Sunday, January 5, 2014

ETL Test Scenarios and TestCases

Basic Validation in ETL testing... 


Mapping doc validation: 

  • Verify mapping doc whether corresponding ETL information is provided or not. Change log should maintain in every mapping doc.
  • Define the default test strategy If mapping docs are missed out some optional information. Ex: data types length etc
Structure validation:

  1. . Validate the source and target table structure against corresponding mapping do
  2.  Source data type and Target data type should be same.
  3.  Length of data types in both source and target should be equal.
  4.  Verify that data field types and formats are specified
  5.  Source data type length should not less than the target data type length.
  6.  Validate the name of columns in table against mapping doc.
Constraint Validation:

Ensure the constraints are defined for specific table as expected.

Data Completeness Issues:

Ensures that all expected data is loaded in to target table

1. Compare records counts between source and target. Check for any rejected records.

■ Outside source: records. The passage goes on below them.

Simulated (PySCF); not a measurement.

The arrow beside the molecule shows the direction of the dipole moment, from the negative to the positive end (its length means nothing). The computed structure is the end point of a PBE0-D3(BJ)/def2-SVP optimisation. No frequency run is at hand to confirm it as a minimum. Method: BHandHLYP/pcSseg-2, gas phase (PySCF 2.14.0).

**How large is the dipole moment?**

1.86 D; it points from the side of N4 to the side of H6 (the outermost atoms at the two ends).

2. Check Data should not be truncated in the column of target table.

3. Check boundary value analysis (ex: only >=2008 year data has to load into the target

Data Correctness Issues:

1. Data that is misspelled or inaccurately recorded.

2. Null, non-unique, or out of range data may be stored when the integrity constraints are disabled.
Example: The primary key constraint is disabled during an import function.  Data is entered into the existing data with null unique identifiers.

Data Transformation
1. Create a spread sheet of scenarios of input data and expected results and validate these with the business customer. This is an excellent requirements elicitation step during design and could also be used as part of testing.

2. Create test data that includes all scenarios. Utilize an ETL developer to automate the entire process of populating data sets with the scenario spread sheet to permit versatility and mobility for the reason that scenarios are likely to change.

3. Utilize data profiling results to compare range and submission of values in each field between target and source data.

Data Quality

1. Number check: if in the source format of numbering the columns are as xx_30 but if the target is only 30 then it has to load not pre_fix(xx_). we need to validate.

2.  Date Check: They have to follow Date format and it should be same across all the records. Standard format: yyyy-mm-dd etc..

3. Precision Check: Precision value should display as expected in the target table.

4.  Data Check: Based on business logic, few record which does not meet certain criteria should be filtered out.

5. Null Check: Few columns should display “Null” based on business requirement.

Duplicate check

1. Needs to validate the unique key, primary key and any other column should be unique as per the business requirements are having any duplicate rows.

2. Check if any duplicate values exist in any column which is extracting from multiple columns in source and combining into one column.

3. Some time as per the client requirements we needs ensure that no duplicates in combination of multiple columns within target only.
 Complete Data Validation

1 To validate the complete data set in source and target table minus query is best solution.

2. We need to source minus target and target minus source.
3. If minus query returns any value those should be considered as mismatching rows.